Glitchy Facial Morph Target Animation in OpenGL (C++)

百般思念 提交于 2019-12-05 08:22:15

I had a very similar problem some time ago. As you eventually noticed, your problem most probably lies in the mesh itself. In my case, it was inconsistent mesh triangulation. Using the Triangluate Modifier in Blender solved the problem for me. Perhaps you should give it a try too.

Solkar

Not an answer attempt, I just need more formatting than available for comments.

I cannot tell which data was actually exported from Fasceshift and how that was put into the custom ADTs of the app; my crystal ball is currently busy with predicting the FIFA Wold Cup results.

But generally, a linear morph is a very simple thing:

There is one vector "I" of data for the initial mesh and a vector "F" of equal size for the position data of the final mesh; their count and ordering must match for the tessellation to remain intact.

Given j ∈ [0,count), corresponding vectors initial_ = I[j], final_ = F[j] and a morph factor λ ∈ [0,1] the j-th (zero-based) current vector current_(λ) is given by

current_(λ) = initial_ + λ . (final_ - initial_) = (1 - λ ) . initial_ + λ . final_.


From this perspective, this

vec3 vPosition = neutral_w * vNeutral + 
                 smile_w/2 * vSmile_L + smile_w/2 * vSmile_R;

looks dubious at best.

As I said, my crystal ball is currently defunct, but the naming would imply that, given the OpenGL standard reference frame,

vSmile_L = vSmile_R * (-1,1,1),

this "*" denoting component-wise multiplication, and that in turn would imply cancelling out the morph x-component by above addition.

But apparently, the face does not degenerate into a plane (a line from the projected pov), so the meaning of those attributes is unclear.

That's the reason why I want to look at the effective data, as stated in the comments.


Another thing, not related to the effect in question, but to the the shading algorithm.
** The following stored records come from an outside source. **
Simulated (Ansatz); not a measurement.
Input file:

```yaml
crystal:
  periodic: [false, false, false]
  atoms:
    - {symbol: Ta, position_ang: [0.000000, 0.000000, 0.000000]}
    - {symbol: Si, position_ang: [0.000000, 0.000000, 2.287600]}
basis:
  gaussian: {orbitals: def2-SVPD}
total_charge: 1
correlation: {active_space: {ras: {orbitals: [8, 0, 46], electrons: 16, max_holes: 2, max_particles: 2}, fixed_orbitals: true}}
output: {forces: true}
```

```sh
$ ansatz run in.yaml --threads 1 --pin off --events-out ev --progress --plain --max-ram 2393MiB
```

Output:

As stated in the answer to this

Can OpenGL shader compilers optimize expressions on uniforms?,

the shader optimizer could well optimize pure uniform expressions like the M/V/P calculations done with

uniform float left;
uniform float right;
uniform float top;
uniform float bottom;
uniform float near;
uniform float far;

uniform vec3 cameraPosition;
uniform vec3 lookAtPosition;
uniform vec3 upVector;

/* */   

uniform vec3 pos;
uniform vec3 size;
uniform mat4 quaternion;

but I find it highly optimistic to rely on such assumed optimizations.

if it is not optimized accordingly doing this means doing it once per frame per vertex so for a human face with a LOD of 1000 vertices, and 60Hz that would be done 60,000 times per second by the GPU, instead of once and for all by the CPU.

No modern CPU would give up soul if these calculations are put once on her shoulders, so passing the common trinity of M/V/P matrices as uniforms seems appropriate instead of constructing those matrices in the shader.

For reusing the code from the shaders - glm provides a very glsl-ish way to do GL-related maths in C++.